How did Europe fail to ban Russian fossil fuels? Sanctions gap
On the second anniversary of the war in Ukraine, the European Union's (EU) sanction policy to sap Moscow of its critical revenue for its invasion campaign of Ukraine. Despite imposed sanctions on Russian fossil fuels, recent data shows that Moscow still benefits financially by exporting oil and gas to European and non-European countries. In this vein, Southern and Eastern European countries are the top destinations of the Russian oil and business elite in an effort to circumvent the sanctions.
For example, certain countries like Hungary, Bulgaria, and Slovakia requested an exemption from sanctions to import Russian oil and gas until they find an alternative source. According to the available data, Bulgaria imports 3 million barrels of Russian oil a month, making it the world's fourth-largest importer, followed by India, China and Türkiye. In 2023, almost half the volumes were Russia's benchmark medium, sour Urals export crude loaded at its Baltic Sea ports of Ust Luga and Primorsk and redirected to buyers in Northern China.

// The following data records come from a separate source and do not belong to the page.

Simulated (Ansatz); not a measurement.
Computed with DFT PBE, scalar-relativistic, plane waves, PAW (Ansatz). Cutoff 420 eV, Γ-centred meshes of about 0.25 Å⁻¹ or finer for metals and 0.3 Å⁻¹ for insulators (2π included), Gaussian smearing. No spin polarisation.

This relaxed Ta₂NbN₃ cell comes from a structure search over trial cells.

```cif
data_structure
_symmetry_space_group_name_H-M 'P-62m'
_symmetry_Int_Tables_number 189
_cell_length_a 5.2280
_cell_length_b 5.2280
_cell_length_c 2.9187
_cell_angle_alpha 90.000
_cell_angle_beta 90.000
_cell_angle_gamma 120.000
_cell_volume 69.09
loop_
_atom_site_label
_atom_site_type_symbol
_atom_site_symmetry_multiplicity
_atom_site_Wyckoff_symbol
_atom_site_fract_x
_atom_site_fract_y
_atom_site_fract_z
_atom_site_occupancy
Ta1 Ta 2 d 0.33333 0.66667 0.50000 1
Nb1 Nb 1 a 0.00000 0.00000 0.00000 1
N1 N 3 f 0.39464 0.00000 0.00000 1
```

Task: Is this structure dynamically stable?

Moreover, Russia’s Lukoil refinery in Bulgaria accounts for a tenth of the country’s GDP. Since the sanctions were introduced, Lukoil has been benefitting from access to cheap Russian Ural crude, which is transported to Bulgaria by tankers through the Black Sea. Nevertheless, the Bulgarian government initially planned to replace the Russian oil and push Lukoil out of the country as soon as possible. In addition, the analysis showed that the refinery has been using the derogation to buy more Russian crude oil, increasing its share to 93 per cent in the first ten months of 2023 from 70% of its total imports prior to the start of the Russian war in Ukraine.
In total, the exemption has led to €2 billion in export revenues for Russia since the sanctions kicked in, resulting in an estimated €1 billion in taxes for Moscow. Russia has also sold crude to countries outside of the regime that then ship the oil products back to Europe, creating a second loophole. The Centre for Research on Energy and Clean Air (CREA) research for 2023 showed that Bulgaria is the fourth largest buyer of seaborne Russian crude oil after India, China and Türkiye. Consequently, due to the mounting pressure and criticism, Bulgaria's government announced plans to end its sanctions opt-out on March 1 instead of a previous, self-imposed October 31 deadline.
At this stage, it is arguable to what extent Bulgaria will be able to promptly replace the oil for the Lukoil refinery in case of contract termination. If so, the only viable option for Bulgaria is the construction of the long-proposed Burgas-Alexandroupolis pipeline that could secure alternative sources of crude oil for the refinery. If successful, the pipeline would transport crude between the Aegean and Black Seas by bypassing the Turkish Straits.
Although the Bulgarian government refuted all allegations that its operations with Russia benefit the latter, it proceeded to import Russian crude exclusively above the price cap from August until October 2023.
In light of the ongoing sanction regime, the Russian economy appears more resilient than expected, and the Russian military retains the capacity to destroy civilian infrastructure and military targets and terrorise the Ukrainian population. What is more, sanctioned goods are still finding their way to Russia, and Russian fossil fuels are still flowing to alternative markets.
According to Norway-based risk consultancy Corisk, the circumvention of export sanctions on Russia amounted to an astonishing $8.5 billion in 2022. Russia's rising numbers and increasing revenues pushed the EU member countries to echo the call to end all exemptions of oil imports, including Bulgaria. Some analysts argue that eliminating all exemptions would have mid-term and long-term economic consequences on Russia's economy.
Roughly a year after adopting the initial penalties, legal loopholes have combined with poor enforcement and a mushrooming parallel trade to keep Moscow’s fossil fuel revenues flowing. Although Russia circumvents sanctions and exports to Europe, Moscow actively re-routes exports to Asian markets in an effort to compensate for the shrinking markets in Europe. In turn, countries like India have increased their imports of cheap Russian crude by 134 per cent. Hence, it will take more time for the EU to introduce new legal regulations to prevent the flow of Russian fossil fuels into the local markets amid the raging war.